If the nomination is confirmed by the state Senate, Lupe Martinez, 49, would become the first woman confirmed as a corrections secretary in New Mexico's history.
Lupe Martinez, no relation to the governor-elect, has 25 years of experience in the state Corrections Department. She began her career as a classification officer and worked her way up through the ranks, becoming warden at the Grants prison in August 2009.
The governor-elect said Monday she chose Martinez because of her understanding of the department "from one end to the other."
Lupe Martinez started in corrections as an intern while earning her college degree and said she fell in love with it.
"It has been a challenge and an adventure," she said.
She likes the work because "you always have to be on your toes. ... There is never a quiet day, and no day is the same as yesterday," she said.
Before becoming warden in Grants, she was warden of the Roswell Correctional Center from May 2008 to August 2009, a deputy warden in charge of various programs at the Southern New Mexico Correctional Facility in Las Cruces from February 2003 to May 2008 and an associate warden of programs at the Las Cruces prison twice, from from July 1993 to June 1996 and from August 1999 to February 2003. She also was warden at the Fort Stanton Correctional Facility in 1999.
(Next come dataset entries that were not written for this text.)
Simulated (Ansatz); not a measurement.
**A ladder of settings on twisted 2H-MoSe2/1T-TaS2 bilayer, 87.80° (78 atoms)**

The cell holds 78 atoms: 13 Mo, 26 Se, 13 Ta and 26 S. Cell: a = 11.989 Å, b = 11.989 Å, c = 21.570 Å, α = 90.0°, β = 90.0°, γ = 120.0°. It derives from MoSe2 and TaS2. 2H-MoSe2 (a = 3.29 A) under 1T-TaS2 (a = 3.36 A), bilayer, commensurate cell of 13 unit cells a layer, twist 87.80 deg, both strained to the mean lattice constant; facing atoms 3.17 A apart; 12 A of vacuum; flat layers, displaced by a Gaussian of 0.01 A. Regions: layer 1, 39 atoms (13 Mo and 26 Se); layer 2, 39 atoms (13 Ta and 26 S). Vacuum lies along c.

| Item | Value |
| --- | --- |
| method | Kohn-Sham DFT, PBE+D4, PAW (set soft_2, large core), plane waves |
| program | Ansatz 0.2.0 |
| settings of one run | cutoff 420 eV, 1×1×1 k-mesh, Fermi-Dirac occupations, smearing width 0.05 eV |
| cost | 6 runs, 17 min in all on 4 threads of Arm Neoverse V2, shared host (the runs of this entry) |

She also is president of the National Organization for Hispanics in Criminal Justice and president of the New Mexico Women in Corrections.
She earned a bachelor's degree in criminal justice and social work in 1985 from New Mexico State University in Las Cruces.
Lupe Martinez said the biggest challenge facing the department is the budget, but the first priority must be safety — "the safety of the public out here, our staff that works in the prison and of course, the inmates."
The governor-elect said her administration will not consider early release of inmates, noting the prison system is not overpopulated. New Mexico's prison population was 6,733 in August.
"We will look at every other avenue before doing anything about early releases," she said. "A judge has made a judgment, he has sentenced the individual to a particular sentence and we're committed to following through with that sentence."